RMD of Inherited IRA by spouse
A client whose spouse died a couple years ago before reaching RBD rolled the deceased spouse’s traditional IRAs into an inherited IRA for his benefit. In 2022, the deceased spouse would have turned 72 so RMDs should start; however, he’d like to now roll the accounts to his own IRA (spousal IRA rollover).
If he does this, which RMD factor should he use for the 2022 RMD (on the 12/31/21 balance)? The surviving spouse’s life expectancy based on single life table or the surviving spouse’s life expectancy based on uniform lifetime table? Going forward, I assume the uniform lifetime table can be used.
Permalink Submitted by Alan - IRA critic on Tue, 2022-01-25 18:06
His 2022 he would be treated as owning the IRA the entire year. The 12/31/2021 balance for the inherited IRA would be used with the new Uniform Table to determine the 2022 RMD.
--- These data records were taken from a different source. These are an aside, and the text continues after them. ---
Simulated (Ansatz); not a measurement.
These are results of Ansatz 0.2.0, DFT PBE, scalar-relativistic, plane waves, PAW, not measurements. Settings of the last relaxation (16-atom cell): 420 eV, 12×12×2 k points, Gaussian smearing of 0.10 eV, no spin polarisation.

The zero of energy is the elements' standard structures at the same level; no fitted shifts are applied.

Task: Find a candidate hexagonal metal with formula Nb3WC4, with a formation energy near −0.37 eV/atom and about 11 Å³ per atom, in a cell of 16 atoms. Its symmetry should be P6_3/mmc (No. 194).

There is also a default rule which makes him the automatic owner if he fails to complete the full beneficiary RMD (single life table) by the end of 2022. Therefore, if he did nothing and forgot the beneficiary RMD, his actual RMD for 2022 would be that of an owner. This protects sole beneficiary surviving spouses and reduces their late RMDs. But in order to have the IRA titled to conform with the actual RMD status, it is preferable to take action and notify the custodian that the client is electing to assume ownership of the inherited IRA to avoid a confusing situation. This should be done before any distributions are taken this year, since any distribution from the inherited IRA before electing ownership would be treated as a beneficiary RMD and not eligible for rollover.